X

Google raising newspaper morgues from the dead

Search giant begins a project to bring a searchable archive of old newspapers to the Web, in partnership with publishers.

Stephen Shankland Former Principal Writer
Stephen Shankland worked at CNET from 1998 to 2024 and wrote about processors, digital photography, AI, quantum computing, computer science, materials science, supercomputers, drones, browsers, 3D printing, USB, and new computing technology in general. He has a soft spot in his heart for standards groups and I/O interfaces. His first big scoop was about radioactive cat poop.
Expertise Processors, semiconductors, web browsers, quantum computing, supercomputers, AI, 3D printing, drones, computer science, physics, programming, materials science, USB, UWB, Android, digital photography, science. Credentials
  • Shankland covered the tech industry for more than 25 years and was a science writer for five years before that. He has deep expertise in microprocessors, digital photography, computer hardware and software, internet standards, web technology, and more.
Stephen Shankland
3 min read

Updated 2:57 p.m. PDT with Google's commentary about ad revenue sharing and other details. Also, my colleague Rafe Needleman covered Google's launch of the newspaper digitization work at TechCrunch.

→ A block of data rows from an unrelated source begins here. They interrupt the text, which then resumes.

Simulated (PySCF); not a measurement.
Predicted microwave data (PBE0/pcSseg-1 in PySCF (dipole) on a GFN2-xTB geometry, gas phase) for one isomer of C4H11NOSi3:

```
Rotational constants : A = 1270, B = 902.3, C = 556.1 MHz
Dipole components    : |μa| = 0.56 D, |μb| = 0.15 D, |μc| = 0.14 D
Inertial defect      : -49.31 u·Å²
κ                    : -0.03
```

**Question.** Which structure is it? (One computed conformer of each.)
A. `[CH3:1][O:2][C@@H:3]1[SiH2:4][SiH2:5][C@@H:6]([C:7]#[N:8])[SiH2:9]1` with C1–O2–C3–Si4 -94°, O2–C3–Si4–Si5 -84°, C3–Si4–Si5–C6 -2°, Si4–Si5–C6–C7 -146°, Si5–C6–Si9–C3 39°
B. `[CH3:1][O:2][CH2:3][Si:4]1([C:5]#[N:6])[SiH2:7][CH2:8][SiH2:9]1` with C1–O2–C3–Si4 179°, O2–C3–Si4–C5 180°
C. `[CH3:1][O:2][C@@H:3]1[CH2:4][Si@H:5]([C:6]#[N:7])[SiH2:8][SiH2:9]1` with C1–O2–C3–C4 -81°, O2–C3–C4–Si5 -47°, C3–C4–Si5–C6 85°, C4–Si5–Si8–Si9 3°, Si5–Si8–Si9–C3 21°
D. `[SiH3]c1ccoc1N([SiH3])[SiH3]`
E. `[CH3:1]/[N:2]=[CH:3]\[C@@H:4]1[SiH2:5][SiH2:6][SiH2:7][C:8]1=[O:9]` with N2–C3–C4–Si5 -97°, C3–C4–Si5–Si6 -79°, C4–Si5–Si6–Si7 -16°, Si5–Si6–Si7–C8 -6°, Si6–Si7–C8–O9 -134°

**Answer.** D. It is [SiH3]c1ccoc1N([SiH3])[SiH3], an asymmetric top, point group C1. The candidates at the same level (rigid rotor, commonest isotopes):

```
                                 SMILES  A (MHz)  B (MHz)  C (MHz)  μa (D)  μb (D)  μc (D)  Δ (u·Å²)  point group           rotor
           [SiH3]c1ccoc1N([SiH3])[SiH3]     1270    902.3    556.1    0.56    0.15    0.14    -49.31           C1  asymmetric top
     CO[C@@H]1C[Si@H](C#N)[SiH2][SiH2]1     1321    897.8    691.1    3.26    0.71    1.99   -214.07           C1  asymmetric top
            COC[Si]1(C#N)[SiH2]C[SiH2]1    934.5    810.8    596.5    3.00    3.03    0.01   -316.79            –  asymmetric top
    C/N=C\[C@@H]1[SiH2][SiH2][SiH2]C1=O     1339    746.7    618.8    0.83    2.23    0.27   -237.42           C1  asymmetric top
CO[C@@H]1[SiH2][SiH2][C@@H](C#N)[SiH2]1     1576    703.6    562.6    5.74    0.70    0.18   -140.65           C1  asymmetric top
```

Google is making searchable, digital copies of old newspapers available online through partnerships with their publishers, the company said Monday.

Under the ad-supported effort, Google will digitize millions of pages of news archives, including photos, articles, headlines, and advertisements, Google said.

Google's newspaper archive search and display effort is supported by ads, visible on the right edge.
Google's newspaper archive search and display effort is supported by ads, visible on the right edge. (Click to enlarge.) CNET News

"Around the globe, we estimate that there are billions of news pages containing every story ever written. And it's our goal to help readers find all of them, from the smallest local weekly paper up to the largest national daily," said product manager Punit Soni in a blog posting about the effort. "The problem is that most of these newspapers are not available online. We want to change that."

The effort is of particular interest to reporters such as myself who've made the jump from print journalism to online. When I started at CNET News a smidgen shy of 10 years ago, I was initially concerned that the online medium was more ephemeral than print.

But as soon as I realized that CNET's search box opened up our archive of work, I realized that online news actually is more permanent in many ways than a newspaper that's almost invariably recycled or thrown away within a day of its publication. Few have the time and money to visit a newspaper's archive of old papers, called the morgue, or flip through back issues in a state library's microfilm collection.

The results of Google's project initially will be available through the Google News Archive site, Soni said. "Over time, as we scan more articles and our index grows, we'll also start blending these archives into our main search results so that when you search Google.com, you'll be searching the full text of these newspapers as well," he said.

Google didn't reveal which publishers are partners except the Quebec Chronicle-Telegraph and two organizations, ProQuest and Heritage Microfilm. However, examples of the service showed pages from The Evening Independent of St. Petersburg, Fla., the St. Petersburg (Fla.) Times, The Tryon (N.C.) News, and the Pittsburgh Post-Gazette.

The project expands on an earlier partnership to digitize content from The New York Times and The Washington Post, Google said.

Google has tangled with news agencies before over who has rights to content. It settled a lawsuit with Agence France-Presse in 2007 and a similar suit from the Associated Press in 2006.

The profit motive
With Google, it's often hard to tell what project is designed to contribute revenue directly and what's part of the larger corporate mission "to organize the world's information and make it universally accessible and useful," which can have the effect sometimes of making Google's search better, therefore used more often, therefore a better business.


The newspaper effort falls into this profit-and-loss gray area. Although the company is supporting it with advertisements, loftier goals were foremost in the mind of Adam Smith, the director of product management who oversees the newspaper effort, Google Book Search and related efforts.

"For us this is about improving the users' experience on the Web," Smith said. "Our objective is to bring all the world's historical newspaper information online in conjunction with our partners."

That's not to say money isn't involved. Google supplies advertisements on the right edge of the page that are based in part on the content in the newspapers, he said.

The majority of the ad revenue goes to the publishers, Smith said. (Update Sept. 12: Apparently I misheard Smith--it's only the majority of revenue, not the vast majority.)

And other revenue models are possible, he said. "There may be pay-per-view in the future, but we don't have anything to announce now," Smith said.

Although the project involves Heritage Microfilm and ProQuest, which both have microfilm archives, Google is doing the actual scanning of the film. The index has more millions of articles so far, he added.

Currently the system shows only images of the newspapers, not the text that's shown by existing news archive partnerships with newspapers that typically already have digitized much of their content.

Dozens of publishers are involved in the effort, he said.